So, the take away from this year’s Super Bowl ads, or this annual socio-cultural, consumer Rorschach, was all about warmer and fuzzier, more social consciousness, the empowerment of girls and, particularly, a boost for fatherhood.
I’m wondering, however, how much of the softer, lighter, funnier and friendlier focus was actually a compensatory reaction and a reflex to buffer the consuming public from the social tension and political anxiety that has formed a steady drumbeat in the media since last November crashing from ISIS panic, tele-beheadings and re-engagement in Iraq to Ferguson, police killings and widespread civil rights protests to the Charlie Hebdo attack and renewed anxiety over Islamic terrorism.
In that context, one can look at the love onslaught – driven by the gargantuan corporate investment – as a way to not deny or ignore the news and the fear factor so much as to play off of it, using humor and empowerment as this year’s Loctite glue of denial.
This can be seen in two ways. Most recognized and widely acknowledged were the ads that played to the heart and doled out the intimacy. Most significantly, there was the McDonald’s ad that decided to suspend currency and allow people to pay for their junk food with love alone.
Then, the Bud Clydesdales rescue a puppy.
Most telling, though, was one of the night’s most acclaimed ad from Dove, no less. If men are the perpetrators of war and violence, this spot reframed man as Dad, bestowing men them with a grace and nurturance equal to Mom.

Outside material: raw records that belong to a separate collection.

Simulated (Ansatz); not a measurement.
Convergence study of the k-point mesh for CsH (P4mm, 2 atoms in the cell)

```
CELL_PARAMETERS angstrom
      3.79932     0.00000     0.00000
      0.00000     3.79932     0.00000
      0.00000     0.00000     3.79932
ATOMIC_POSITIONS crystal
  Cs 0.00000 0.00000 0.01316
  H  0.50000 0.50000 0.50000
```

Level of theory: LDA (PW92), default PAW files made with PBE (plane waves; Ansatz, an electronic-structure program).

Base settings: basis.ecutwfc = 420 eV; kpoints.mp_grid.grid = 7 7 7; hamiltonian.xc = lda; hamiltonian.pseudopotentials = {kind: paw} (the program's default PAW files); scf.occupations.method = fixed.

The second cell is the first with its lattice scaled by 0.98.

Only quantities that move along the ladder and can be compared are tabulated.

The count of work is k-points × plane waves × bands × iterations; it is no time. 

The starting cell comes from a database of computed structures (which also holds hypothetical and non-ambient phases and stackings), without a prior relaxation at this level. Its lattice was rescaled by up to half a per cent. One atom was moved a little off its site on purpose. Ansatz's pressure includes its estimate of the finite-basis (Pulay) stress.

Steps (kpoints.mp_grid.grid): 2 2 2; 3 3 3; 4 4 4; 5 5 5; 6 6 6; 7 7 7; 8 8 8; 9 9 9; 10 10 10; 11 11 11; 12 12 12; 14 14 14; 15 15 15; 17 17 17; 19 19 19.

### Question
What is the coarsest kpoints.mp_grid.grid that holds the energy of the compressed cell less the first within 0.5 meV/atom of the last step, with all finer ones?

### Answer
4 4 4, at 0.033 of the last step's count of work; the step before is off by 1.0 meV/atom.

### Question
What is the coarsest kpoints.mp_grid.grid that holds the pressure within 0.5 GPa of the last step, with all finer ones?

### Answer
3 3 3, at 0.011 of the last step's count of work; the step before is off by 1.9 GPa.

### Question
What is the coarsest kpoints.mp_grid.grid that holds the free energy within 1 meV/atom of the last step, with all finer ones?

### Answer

This screenshot is actually from this ancillary campaign. In a more focused and disarming approach, Dove doesn’t just elevate men, but America’s warriors.
More to the point, however, were those ads that acknowledged and symbolized the chaos and antagonism out there, then pacified it through humor or some other form of undoing.
My favorite was the Grub Hub “Because Burrito” ad (which really deserved to be named “The Burrito Drone.”) In it, people are attacked by the flying burrito before they learn the lesson of ordering online.
Or, there was the Pierce Brosnan ad for Kia where he’s a secret agent and the boss gives him a kumbaya assignment in which every perceived danger (like the discovery of a rocket launcher) suddenly isn’t.
In the previous instance, a sniper turns into an owl. Or in this example, the missile battery turns into a moose. Hello, cultural denial.
The Morphie phone charger ad likened running out of batteries to the end of days and extreme global warming.
That is, till civilization is bailed out, or re-charged, by (an African-American) God. Talk about “I Have a Dream.”
For mollifying all the scary threats out there, though, nothing could top the Operation Pepsi halftime video set on, well, the USS Lexington. One YouTube commenter, Timothy Simmons, wrote:
This isn’t a salute of our military veterans, it’s using them to sell soda. If Pepsi really wants to support the military it should send a corporate gift to the VA — and don’t publicize it! C’mon man!
That’s right Timothy. But the point, besides consuming away, is that it’s the one place where we can all be safe.